New combat policy for women cracks the ‘Kevlar ceiling’

By Matthew Schofield - McClatchy Newspapers

January 31, 2013 02:24 PM

This is why Marine Capt. Zoe Bedell walked away from active service to her country:

During her second tour of duty in Afghanistan, Bedell, then a lieutenant, ran a team of 47 female Marines in dangerous Helmand province. The location and the jobs were about as tip-of-the-spear as it gets, said Bedell, who’s now 27 and a Marine reservist.

She and her team went door-to-door on patrol, and in doing so faced the same dangers as the male Marines who were doing the same job. They were one of the so-called “Female Engagement Teams.”

Her team, though, wasn’t allowed to officially be living or working at the tip of the spear, so every 30 days or so they had to ship out to a “safer” spot.

“Of course, moving is always dangerous, which means that unnecessary movement is unnecessarily dangerous,” she said. “We were willing. We were needed. But we weren’t allowed. And the sole reason for that was that we were women.

“It became very clear to me that I was working in an organization which officially viewed me as a second-class citizen. I knew it was time to get out.”

Welcome to the Kevlar ceiling, and a prime reason that the Pentagon recently ended what was widely seen as an increasingly illogical ban on women in combat. The ban was running counter to reality. Women in the military already were serving on the front lines, just not getting full credit for their combat roles because it was officially prohibited.

Those familiar with the impact of the ban on women in combat say that while public chatter has focused on emotional and sensational-sounding issues – Where will female combat troops take bathroom breaks, or can women be expected to carry 200-pound wounded male soldiers to safety? – the reasons to lift it rest in the numbers.

About one in five junior officers across the services, for instance, are women. But because official combat roles were ruled out of bounds for women, and those roles are always at least the tiebreaker, if not the primary determinant, in promotions to higher ranks, the percentages of women decline as ranks increase.

By the time service members reach the rank of general, women are down to about one in 12, according to Pentagon statistics.

Lt. Cmdr. Nathan Christensen, a Pentagon spokesman, said the Department of Defense hadn’t looked backward to try to project what gender diversity in the ranks would look like if the combat ban had been lifted before this last decade of overseas wars.
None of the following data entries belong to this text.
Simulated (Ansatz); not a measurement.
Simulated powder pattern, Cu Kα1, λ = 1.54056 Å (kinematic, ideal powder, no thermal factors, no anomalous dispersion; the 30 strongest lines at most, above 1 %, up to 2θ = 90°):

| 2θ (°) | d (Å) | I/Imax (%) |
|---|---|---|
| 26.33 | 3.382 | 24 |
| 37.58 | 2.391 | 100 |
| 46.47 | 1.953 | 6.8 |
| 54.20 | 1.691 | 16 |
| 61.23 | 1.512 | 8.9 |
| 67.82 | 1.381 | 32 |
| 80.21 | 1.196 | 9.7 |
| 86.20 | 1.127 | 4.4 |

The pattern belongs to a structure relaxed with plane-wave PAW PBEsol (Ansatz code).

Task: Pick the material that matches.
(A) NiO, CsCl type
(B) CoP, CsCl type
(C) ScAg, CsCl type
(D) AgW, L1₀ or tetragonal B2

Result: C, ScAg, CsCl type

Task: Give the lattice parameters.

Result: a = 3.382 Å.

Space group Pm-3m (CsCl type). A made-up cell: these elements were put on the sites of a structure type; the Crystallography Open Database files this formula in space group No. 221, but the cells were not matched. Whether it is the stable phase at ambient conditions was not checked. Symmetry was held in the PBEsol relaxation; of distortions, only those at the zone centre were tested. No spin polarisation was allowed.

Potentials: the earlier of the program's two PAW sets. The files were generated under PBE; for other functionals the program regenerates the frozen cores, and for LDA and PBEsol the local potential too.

Still, he said a Pentagon report last year to Congress and similar report by the Rand Corp. found no evidence of women “having less than equitable opportunities to compete and excel” before the ban was lifted.

Other concerns, such as more women among the higher ranks would change the nature of the military in decades to come, were widely dismissed. Women who volunteer for service are volunteering to follow orders, just like men who volunteer, military experts said.

The Pentagon report did note that women remained in the military longer than 20 years less often than men did, and that’s the point in a career at which promotions to the top are made.

But military experts and some women in the service say that misses the point. About 80 percent of generals come from combat backgrounds. Banned from combat, women would see their careers being limited. In November, for instance, 237,000 positions in the military _ such as infantry _ were closed to women.

“If you’re on a track to try to become a general, all the rotations you have in your portfolio impact your ability to move up,” said Missouri Democratic Sen. Claire McCaskill, who’s a member of the Senate Armed Services Committee. “This acknowledgement that they are in combat will allow women to get that heft that will allow more of them to move up in the ranks and get those top jobs.”

Tammy Schultz, the national security and joint warfare director at the U.S. Marine Corps War College, which deals mostly with colonels and above, said that even in her classes, women were sparse. So while the studies accurately indicate that women leave the service before advancing, it’s a classic chicken or egg question:

Are they leaving early because they see the limitations, or do their early exits account for the lack of progress?

“Most general and flag officers come from the combat arms, and if you aren’t allowed to serve on the front lines, by definition your ability to rise through the ranks is more difficult, frankly, whether you are a man or a woman, at that point,” Schultz said.

Critics note that women leaving instead of staying in the service meant the United States wasn’t getting the best return out of the investment it was making in female officers.

In combat zones, military leaders acknowledged that women have been needed this past decade.

In Iraq, for instance, the lack of women when searching door-to-door for weapons in Anbar province meant that male troops were often left to search Iraqi women, a fact that enraged many Iraqi men and some claim fueled the insurgency. A male soldier searching a woman in Iraq was seen as a sexual assault. When the solution became to allow husbands to witness the searches, men complained that they were being forced to watch U.S. soldiers rape their wives.

This led the Marines to create all-female units known as “lioness teams,” which in Afghanistan were renamed female engagement teams, such as the one that Bedell led.

South Carolina Republican Sen. Lindsey Graham, who serves on the Armed Service Committee and was a military lawyer in Iraq, said wars in which everyone was at the front, such as Iraq and Afghanistan, had shown “women serving valiantly all over the world . . . . The concern is, will standards over time be diminished? If they’re not, it would be hard to complain.”

Bedell noted the evidence of the past decade proved that the old system wasn’t working for anyone.

“The Marine Corps was hardly at the forefront of gender equality, but they were at the forefront of getting the job done, and to get the job done they had to figure out ways around the ban,” she said. “It just became increasingly clear as you advanced that under that ban, the military really didn’t want you. It wasn’t about ability, it was about gender, and that just didn’t make sense.”